Canadian Labour Congress (CLC) President Hassan Yussuff played an important role in shutting down the three-month-long strike British Columbia’s 41,000 public school teachers mounted in defence of public education.

According to recent reports in the Globe and Mail, Yussuff was instrumental in getting the BCTF leadership to resume bargaining with the government and accept a sell-out contract. This included flying to British Columbia to meet with British Columbia Liberal Premier Christy Clark’s chief of staff, then arranging for a secret meeting between himself, Clark and B.C. Teachers’ Federation President Jim Iker. At this second meeting, Yussuff and Iker assured BC’s right-wing premier that they intended to challenge neither her government nor its austerity agenda.

The intervention of the newly elected president of the 3.3 million-member CLC to end the teachers’ strike on the government’s terms is yet another object lesson as to the unions’ role in suppressing working-class opposition to the dismantling of public services and concession contracts.

It is highly unusual for the head of the CLC to become directly involved in labour disputes or discuss them with provincial premiers. That is usually seen as falling within the purview of the union involved and the respective provincial labour federation.

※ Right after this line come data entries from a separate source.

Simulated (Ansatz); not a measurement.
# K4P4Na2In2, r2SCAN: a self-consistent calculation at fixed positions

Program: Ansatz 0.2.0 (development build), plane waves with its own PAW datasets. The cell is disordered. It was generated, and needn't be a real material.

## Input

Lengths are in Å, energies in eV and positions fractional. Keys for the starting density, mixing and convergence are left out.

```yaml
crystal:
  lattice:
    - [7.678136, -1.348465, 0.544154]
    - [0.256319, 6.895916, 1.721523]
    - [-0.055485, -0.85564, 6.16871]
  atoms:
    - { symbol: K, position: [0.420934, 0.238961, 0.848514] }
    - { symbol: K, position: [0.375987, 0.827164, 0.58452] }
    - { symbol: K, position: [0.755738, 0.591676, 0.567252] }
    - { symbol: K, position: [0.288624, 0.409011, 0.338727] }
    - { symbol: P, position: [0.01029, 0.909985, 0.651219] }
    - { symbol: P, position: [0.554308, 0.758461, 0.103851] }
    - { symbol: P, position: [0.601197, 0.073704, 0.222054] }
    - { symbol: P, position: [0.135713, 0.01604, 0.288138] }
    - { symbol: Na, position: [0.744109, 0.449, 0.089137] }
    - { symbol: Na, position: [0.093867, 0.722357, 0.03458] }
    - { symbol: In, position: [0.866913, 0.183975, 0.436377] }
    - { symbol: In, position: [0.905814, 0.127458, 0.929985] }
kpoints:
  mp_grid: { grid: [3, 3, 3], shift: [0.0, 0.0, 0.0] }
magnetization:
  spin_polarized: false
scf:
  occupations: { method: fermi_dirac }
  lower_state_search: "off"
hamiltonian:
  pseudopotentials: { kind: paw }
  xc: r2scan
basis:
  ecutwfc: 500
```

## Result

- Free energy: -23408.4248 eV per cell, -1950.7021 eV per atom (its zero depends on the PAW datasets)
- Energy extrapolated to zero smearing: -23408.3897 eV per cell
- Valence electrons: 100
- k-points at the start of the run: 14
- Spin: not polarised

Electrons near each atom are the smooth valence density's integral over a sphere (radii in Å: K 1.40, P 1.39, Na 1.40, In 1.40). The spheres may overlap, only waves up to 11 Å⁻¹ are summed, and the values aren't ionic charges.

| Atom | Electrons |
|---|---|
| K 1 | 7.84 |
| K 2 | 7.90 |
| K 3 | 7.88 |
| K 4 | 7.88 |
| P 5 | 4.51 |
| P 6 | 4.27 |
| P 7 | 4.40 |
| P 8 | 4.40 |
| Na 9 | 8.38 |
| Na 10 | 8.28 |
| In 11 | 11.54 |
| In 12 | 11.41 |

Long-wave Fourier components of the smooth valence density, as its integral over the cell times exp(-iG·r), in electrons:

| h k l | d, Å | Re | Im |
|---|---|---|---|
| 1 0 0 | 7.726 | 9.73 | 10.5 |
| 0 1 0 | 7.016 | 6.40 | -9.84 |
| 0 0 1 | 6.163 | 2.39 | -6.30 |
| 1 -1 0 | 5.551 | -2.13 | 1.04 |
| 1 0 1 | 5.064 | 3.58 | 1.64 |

But Yussuff, the labour bureaucracy, and their allies in the social-democratic New Democratic Party became increasingly worried that the teachers’ strike could trigger a broader working-class challenge to the BC Liberal government and its austerity program. At the start of the 2014-15 school year, there was a groundswell of support for the teachers. Although the unions did next to nothing to mobilize this support, students and parents flocked to picket lines and rallies in defence of public education.

Less than four days after Yussuff and Iker met with Clark, the BCTF announced a deal to end the strike.

Teachers subsequently voted to accept it, but only—as even the corporate media was forced to concede—reluctantly.

While the BCTF has claimed that the new six-year contract contains appreciable gains for teachers, not a single one of their key demands was met.

On the core issues of class size and class composition limits and increased support for “special needs” students—issues that most directly impact on teachers’ workload and the quality of education they can provide—the union effectively imposed the government’s directives. The deal provides for a paltry $400 million in increased funding for education over the next five years—this when the government has siphoned off more than $3 billion from the province’s school system as the result of the $300 million annual cut it made to the education budget in 2002.

As Victoria schoolteacher Tara Ehrcke noted, in an average-size school district the new contract will result in the hiring of five to 10 additional teachers or about one for every five schools. “The primary reason that teachers decided to take job action,” wrote Ehrcke, “…was to see significant and genuine gains for students in our classroom. This is not the deal that will restore sanity to public education, and it is not a fair deal for teachers and students.”

In addition, the new deal will result in a further erosion of teachers’ wages. The negotiated wage hikes of 7.25 percent spread over six years—or roughly 1.2 percent per annum—is actually a pay cut when inflation is figured into the equation. The teachers, among the lowest paid in Canada, had not received a wage increase since 2010. Over the course of the strike, the teachers—who did not receive any strike pay during the dispute—each lost on the order of $8,000 to $10,000 in wages.

The union also agreed to set aside, irrespective of what the courts ultimately decide concerning the legality of previous anti-teacher legislation, all grievances resulting from it in exchange for a one-time payment of about $105 million. Earlier the union had been demanding double this amount.

The provincial Liberal government lost little time in crowing that the new contract falls well within its “affordability zone”—i.e. the reactionary fiscal framework it has created through years of social spending cuts and tax cuts for big business and the rich. The corporate media also praised the agreement, noting that much of the additional money the government has pledged to invest in public education is coming from money saved by not paying teachers during their three-month strike.

After the sell-out deal was pushed through, Iker and Yussuff explained to the Globe and Mail how the deal to end the strike was put together. Clearly, they saw their Globe interviews as a means of demonstrating the pivotal role unions play in suppressing the class struggle.

It was Jerry Dias, the head of Unifor (formerly the Canadian Auto Workers union), who, with a view to ending the teachers’ strike, first introduced the newly elected CLC president to Premier Clark when their paths all crossed in late August at a Prince Edward Island hotel.

Yussuff later explained that pivotal in gaining the Premier’s confidence was his spelling out to her that the BCTF and the unions as a whole were adamantly opposed to any challenge to her government and its “right to govern”—i.e. to impose the dictates of big business. As Yussuff told the Globe, “No matter how much disagreement you may have with somebody, you have to put those things aside and focus on the issue at hand. This was not, in my view, a political desire to somehow think we were going to defeat the government or cause them grief.”

Iker held similar views. “I don’t have any animosity with the Premier,” he said about the politician who is vilified by his membership as the central player in a vicious, decade-long attack on public education. “There have been issues with the relationship with this government—I don’t know if you want to call it bad blood, maybe there is a difference in core values—but you have to work with government.”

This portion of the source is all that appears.